Great Wall of Sandwich (Sandwich, New Hampshire): This is a long wall, low wall with a zinc statue of a mythical Greek character Niobe atop it. The oddity comes with the story. It was erected in the late 1870s by a man who grew up in Sandwich named Isaac Adams. When he was 19, nobody would give him bus fare to Boston, but he moved to the city anyway, invented the steam-powered printing press, got filthy rich, moved back home, bought everybody’s homes and tore them down for his estate. The wall and statue were to remind his fellow Sandwich-people what jerks they were. The most accessible part parallels Little Pond Road. In 1941, the statue fell, smashed, and was lost. It wasn’t until this decade that the pieces were found (under a pile of manure in a horse barn), reassembled, and reinstalled to remind the Sandwich people what jerks they are.

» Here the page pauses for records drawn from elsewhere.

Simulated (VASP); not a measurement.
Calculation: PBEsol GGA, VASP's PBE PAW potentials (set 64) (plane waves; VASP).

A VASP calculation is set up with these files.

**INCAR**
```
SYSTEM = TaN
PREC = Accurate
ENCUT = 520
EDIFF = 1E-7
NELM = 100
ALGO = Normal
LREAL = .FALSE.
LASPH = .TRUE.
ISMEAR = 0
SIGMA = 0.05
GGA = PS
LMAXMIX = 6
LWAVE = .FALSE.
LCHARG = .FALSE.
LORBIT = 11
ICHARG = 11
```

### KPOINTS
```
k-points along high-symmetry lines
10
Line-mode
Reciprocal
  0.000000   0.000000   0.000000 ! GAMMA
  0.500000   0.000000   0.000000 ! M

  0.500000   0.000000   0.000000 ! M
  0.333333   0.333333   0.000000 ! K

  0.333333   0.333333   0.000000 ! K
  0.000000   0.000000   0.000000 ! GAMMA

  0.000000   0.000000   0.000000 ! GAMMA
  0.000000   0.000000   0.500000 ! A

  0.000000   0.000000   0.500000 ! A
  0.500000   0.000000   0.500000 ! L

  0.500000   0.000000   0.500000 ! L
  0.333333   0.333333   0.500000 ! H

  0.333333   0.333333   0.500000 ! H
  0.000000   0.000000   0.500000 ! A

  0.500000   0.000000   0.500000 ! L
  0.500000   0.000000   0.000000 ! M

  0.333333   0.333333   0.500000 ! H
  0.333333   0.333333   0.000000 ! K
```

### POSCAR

Toynbee Tile (Manhattan, New York): Okay, that line from the first paragraph about not wanting to read 1,000 words? It doesn’t apply to Toynbee Tiles. However, I kind of don’t want to tackle this 30-year-old mystery about strange tiles pressed into the asphalt of various cities that madly outline a vague conspiracy theory involving Jupiter and Ray Bradbury and
2001: A Space Oddity. It's too overwhelming. Besides,
this documentary here is pretty much the last word on them. I also feel like I need to have found at least three in my life, and I’ve only found two, and didn’t take a photo of the first one. I caught the below one in New York when I was in town for the
2015 Edgar Awards. I don’t even remember what road it was. I just remember standing in the middle of a busy crosswalk like a madman trying feverishly to take in-focus pictures of it without anybody’s feet crossing the frame and before the traffic light changed.